If $E, F, G$ and $H$ are respectively the midpoints of the sides of a parallelogram $ABCD$,show that $ar(EFGH) = \frac{1}{2} ar(ABCD)$.

(N/A) In parallelogram $ABCD$,$E, F, G$ and $H$ are the midpoints of $AB, BC, CD$ and $DA$ respectively. Draw $GE$.
In parallelogram $ABCD$,$AB \parallel CD$ and $AB = CD$.
$\therefore BE \parallel CG$ and $BE = (\frac{1}{2} AB) = CG = (\frac{1}{2} CD)$.
$\therefore$ Quadrilateral $EBCG$ is a parallelogram.
$\therefore GE \parallel BC$.
Now,$\Delta EFG$ and parallelogram $EBCG$ are on the same base $GE$ and between the same parallels $GE$ and $BC$.
$\therefore ar(EFG) = \frac{1}{2} ar(EBCG)$ ... $(1)$
Similarly,$\Delta EHG$ and parallelogram $AEGD$ are on the same base $GE$ and between the same parallels $GE$ and $AD$.

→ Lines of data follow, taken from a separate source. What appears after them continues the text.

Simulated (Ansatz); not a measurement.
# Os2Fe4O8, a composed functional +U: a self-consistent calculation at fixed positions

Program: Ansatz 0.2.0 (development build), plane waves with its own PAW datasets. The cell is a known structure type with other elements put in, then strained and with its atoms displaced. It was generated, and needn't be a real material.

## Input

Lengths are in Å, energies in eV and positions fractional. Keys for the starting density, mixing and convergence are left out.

$\therefore ar(EHG) = \frac{1}{2} ar(AEGD)$ ... $(2)$
Adding $(1)$ and $(2)$,
$ar(EFG) + ar(EHG) = \frac{1}{2} ar(EBCG) + \frac{1}{2} ar(AEGD)$
$\therefore ar(EFGH) = \frac{1}{2} [ar(EBCG) + ar(AEGD)]$
$\therefore ar(EFGH) = \frac{1}{2} ar(ABCD)$